Suffice to say, it's a huge honor to win the James Walter Kennedy award. Thus far, the Detroit Pistons (players and organization) have made the most impact on their community, having won five awards. Kevin Garnett won the award in 2006 after donating $1.2 million for Hurricane Katrina relief efforts. Other players who've won this prestigious award include NBA greats: Steve Nash, Magic Johnson, and Alonzo Mourning.
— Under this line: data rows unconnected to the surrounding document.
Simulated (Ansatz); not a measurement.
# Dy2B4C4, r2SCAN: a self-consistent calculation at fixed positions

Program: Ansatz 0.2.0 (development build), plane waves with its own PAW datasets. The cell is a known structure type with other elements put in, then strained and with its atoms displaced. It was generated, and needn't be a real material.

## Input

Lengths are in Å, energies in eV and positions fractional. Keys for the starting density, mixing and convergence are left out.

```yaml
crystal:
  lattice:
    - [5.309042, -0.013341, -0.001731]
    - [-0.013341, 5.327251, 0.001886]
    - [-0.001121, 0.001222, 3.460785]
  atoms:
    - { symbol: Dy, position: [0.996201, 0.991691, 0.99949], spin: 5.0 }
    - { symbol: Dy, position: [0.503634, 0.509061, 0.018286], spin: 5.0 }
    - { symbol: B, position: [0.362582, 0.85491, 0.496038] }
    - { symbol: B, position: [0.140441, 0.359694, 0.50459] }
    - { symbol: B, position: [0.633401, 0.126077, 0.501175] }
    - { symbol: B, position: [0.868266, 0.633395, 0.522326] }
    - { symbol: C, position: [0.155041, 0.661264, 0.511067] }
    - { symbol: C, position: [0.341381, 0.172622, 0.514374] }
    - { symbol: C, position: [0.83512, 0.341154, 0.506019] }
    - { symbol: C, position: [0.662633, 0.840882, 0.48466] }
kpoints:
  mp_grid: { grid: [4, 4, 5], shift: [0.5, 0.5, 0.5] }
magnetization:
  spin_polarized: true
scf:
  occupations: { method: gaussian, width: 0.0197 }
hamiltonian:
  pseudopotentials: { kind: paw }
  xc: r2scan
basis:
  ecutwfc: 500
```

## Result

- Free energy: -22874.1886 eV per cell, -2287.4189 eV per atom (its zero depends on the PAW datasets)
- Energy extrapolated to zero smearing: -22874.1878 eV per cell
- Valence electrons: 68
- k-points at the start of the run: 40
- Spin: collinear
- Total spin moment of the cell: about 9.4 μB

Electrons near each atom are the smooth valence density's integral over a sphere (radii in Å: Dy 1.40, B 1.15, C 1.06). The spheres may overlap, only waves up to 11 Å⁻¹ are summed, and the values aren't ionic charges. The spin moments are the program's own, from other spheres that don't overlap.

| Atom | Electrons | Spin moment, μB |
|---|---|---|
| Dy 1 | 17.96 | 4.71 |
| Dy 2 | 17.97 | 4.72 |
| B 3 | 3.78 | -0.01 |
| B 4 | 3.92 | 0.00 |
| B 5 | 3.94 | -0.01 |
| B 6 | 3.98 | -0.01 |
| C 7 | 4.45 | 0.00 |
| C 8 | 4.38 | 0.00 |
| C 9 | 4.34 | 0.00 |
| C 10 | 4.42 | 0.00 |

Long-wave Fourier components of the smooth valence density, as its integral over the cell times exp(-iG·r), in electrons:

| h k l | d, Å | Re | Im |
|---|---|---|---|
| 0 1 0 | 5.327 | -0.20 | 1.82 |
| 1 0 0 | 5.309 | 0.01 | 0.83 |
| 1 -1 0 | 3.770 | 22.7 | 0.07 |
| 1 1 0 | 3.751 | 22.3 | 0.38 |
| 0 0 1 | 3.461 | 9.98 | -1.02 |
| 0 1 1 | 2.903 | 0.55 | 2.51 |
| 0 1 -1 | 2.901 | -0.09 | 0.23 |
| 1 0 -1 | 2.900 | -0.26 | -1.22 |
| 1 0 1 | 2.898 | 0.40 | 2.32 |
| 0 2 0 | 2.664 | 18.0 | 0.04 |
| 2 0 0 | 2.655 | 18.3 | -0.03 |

The 2010 award recipient is Samuel Dalembert from the Philadelphia 76ers. Dalembert is of Haitian heritage. In fact, he was born in Port-au-Prince, Haiti and lived there for fourteen years before moving to Montreal. After the Haiti Earthquake, Dalembert traveled to his home country to aid in the relief efforts and personally council those devastated by the quake. In addition to his personal time and involvement with Haiti Relief, he pledged $100,000 to UNIFCEF.
This award truly comes well deserved. We'll continue to root for Samuel, on and off the court. He is the true definition of role model, and with more players like him, our world becomes a much brighter place. Samuel Dalembert sets an extraordinary example for all of us to live by.
Birthdate: May 10, 1981
Hometown: Port-au-Prince, Haiti
College: Seton Hall
Team: Drafted in the first round, 26th pick to the Philadelphia 76ers in 2001. He is still with the team.